A week or two ago, Wikileaks predicted
the arrest, and the Ecuadorian foreign ministry responded with what we now know
were lies. The recent re-arrest of Chelsea Manning (largely
ignored by the media) was also an element in this game. Her confinement,
designed to force her to divulge information about links with Wikileaks, is
part of the prosecution that awaits Assange when (if) the US gets hold of him.
There were also clues
in the long, slow well-orchestrated campaign of character assassination
which reached the lowest level imaginable a couple of months ago with
unverified rumors that the Ecuadorians wanted to get rid of him because of his
bad smell and dirty clothes.
In the first stage of attacks
on Assange, his ex-friends and collaborators went public with claims that Wikileaks
began well but then it got bogged down with Assange’s political bias (his
anti-Hillary obsession, his suspicious ties with Russia…). This was followed by
more direct personal defamations: he is paranoiac and arrogant, obsessed by
power and control.
Assange a paranoiac? When you
live permanently in an apartment which is bugged from above and below, victim
of constant surveillance organised by secret services, who wouldn’t be that?

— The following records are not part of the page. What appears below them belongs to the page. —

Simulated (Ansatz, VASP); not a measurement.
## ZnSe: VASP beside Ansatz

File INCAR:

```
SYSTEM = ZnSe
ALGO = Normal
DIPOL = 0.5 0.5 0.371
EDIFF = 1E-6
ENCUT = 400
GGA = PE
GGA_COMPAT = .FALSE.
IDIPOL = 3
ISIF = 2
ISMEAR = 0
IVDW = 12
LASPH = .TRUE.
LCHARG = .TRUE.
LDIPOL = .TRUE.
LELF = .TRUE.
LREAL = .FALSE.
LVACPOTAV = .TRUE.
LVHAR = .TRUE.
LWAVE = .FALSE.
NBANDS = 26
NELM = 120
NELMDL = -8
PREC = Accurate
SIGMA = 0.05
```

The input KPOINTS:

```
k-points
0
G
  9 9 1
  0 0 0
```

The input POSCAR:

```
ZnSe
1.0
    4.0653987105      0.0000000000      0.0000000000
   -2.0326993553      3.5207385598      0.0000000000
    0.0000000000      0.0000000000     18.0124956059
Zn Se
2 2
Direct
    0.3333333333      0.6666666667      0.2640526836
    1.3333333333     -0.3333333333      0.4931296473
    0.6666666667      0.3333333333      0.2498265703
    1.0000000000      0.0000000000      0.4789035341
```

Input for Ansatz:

Megalomaniac? When the (now ex-) head of the CIA says your arrest is his
priority, does not this imply that you are a “big” threat to some, at least?
Behaving like the head of a spy organisation? But Wikileaks IS a spy
organisation, although one that serves the people, keeping them informed on
what goes on behind the scenes.
So let’s move to the big
question: why now? I think one name explains it all: Cambridge Analytica – a
name which stands for all Assange is about, for what he fights against, and
describes the link between great private corporations and government agencies.
Remember how big topic an
obsession Russian meddling in the US elections became – now we know it was not
Russian hackers (with Assange) who nudged the people towards Trump. Instead
they were pushed our own data-processing agencies who joined up with political
forces.
This doesn’t mean that Russia
and their allies are innocent: they probably did try influence the outcome in
the same way that the US does it in other countries (only in this case, it is
called helping democracy). But it means the big bad wolf who distorts our
democracy is here, not in the Kremlin – and this is what Assange was claiming
all the time.
But where, exactly, is this
big bad wolf? To grasp the whole scope of this control and manipulation, one
should move beyond the link between private corporations and political parties
(as is the case with Cambridge Analytica), to the interpenetration of data
processing companies like Google or Facebook
and state security agencies.
We shouldn't be shocked at
China but at ourselves who have accepted the same regulation while believing
that we retain out full freedom, and that our media just help us to realise our
goals. In China people are fully aware that they are regulated.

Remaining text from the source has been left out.